The order applies to every executive department and agency. It instructs agency heads to review all existing regulations, guidance documents, and policies that could slow AI development or deployment. The White House release states the United States leads globally in AI because of private-sector talent and because previous administrations refused to cede ground to competitors.

The order changes the prior regulatory posture by requiring agencies to identify and propose revisions to rules that “unduly hinder” AI innovation. Agencies must submit those proposals to the White House within 90 days of the June 2, 2026 signing date.

Simultaneously, the order directs the Commerce Department to strengthen export controls and outbound investment restrictions targeting AI models, training data, and related hardware destined for China, Russia, Iran, and North Korea.

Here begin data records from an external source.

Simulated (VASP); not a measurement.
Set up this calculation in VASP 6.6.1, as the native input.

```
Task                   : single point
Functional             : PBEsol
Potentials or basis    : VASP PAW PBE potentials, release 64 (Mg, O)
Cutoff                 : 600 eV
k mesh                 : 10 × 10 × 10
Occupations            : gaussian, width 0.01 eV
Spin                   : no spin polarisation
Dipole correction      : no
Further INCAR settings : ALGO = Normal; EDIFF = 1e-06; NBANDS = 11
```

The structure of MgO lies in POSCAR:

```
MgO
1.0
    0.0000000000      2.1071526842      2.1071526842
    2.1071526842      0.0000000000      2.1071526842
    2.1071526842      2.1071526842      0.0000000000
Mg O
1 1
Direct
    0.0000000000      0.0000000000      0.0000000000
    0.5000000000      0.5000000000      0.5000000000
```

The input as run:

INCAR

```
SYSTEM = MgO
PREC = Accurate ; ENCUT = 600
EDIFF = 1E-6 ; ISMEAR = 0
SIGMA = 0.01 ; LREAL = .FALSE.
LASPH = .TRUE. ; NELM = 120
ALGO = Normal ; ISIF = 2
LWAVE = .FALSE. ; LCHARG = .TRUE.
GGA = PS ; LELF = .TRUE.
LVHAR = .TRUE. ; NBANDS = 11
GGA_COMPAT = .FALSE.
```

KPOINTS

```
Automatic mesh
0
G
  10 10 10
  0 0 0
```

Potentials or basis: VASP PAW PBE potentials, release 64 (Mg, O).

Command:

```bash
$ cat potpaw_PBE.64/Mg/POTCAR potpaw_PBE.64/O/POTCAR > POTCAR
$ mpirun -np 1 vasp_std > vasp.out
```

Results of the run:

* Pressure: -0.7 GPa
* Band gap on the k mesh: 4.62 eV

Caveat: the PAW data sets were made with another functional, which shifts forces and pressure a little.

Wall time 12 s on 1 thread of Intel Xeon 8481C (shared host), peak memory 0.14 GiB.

Downstream, the Commerce Department must publish an updated list of controlled AI technologies by Sept. 30, 2026. Agencies that fund or conduct AI research will face new mandatory security reviews before any new grants or contracts are awarded. The order also requires the secretaries of Defense, Homeland Security, and Commerce to deliver a joint report within 180 days on vulnerabilities in the domestic semiconductor supply chain that could affect AI training capabilities.

Congress will receive the report and must decide whether to amend existing statutes such as the Export Control Reform Act to match the new policy.

This is the first comprehensive AI policy action of Trump’s second term. It builds on export controls first tightened under the Biden administration in October 2022 and expanded in 2023 and 2024. The new order cites the President’s authority under the Constitution, the Defense Production Act, and the Export Control Reform Act of 2018.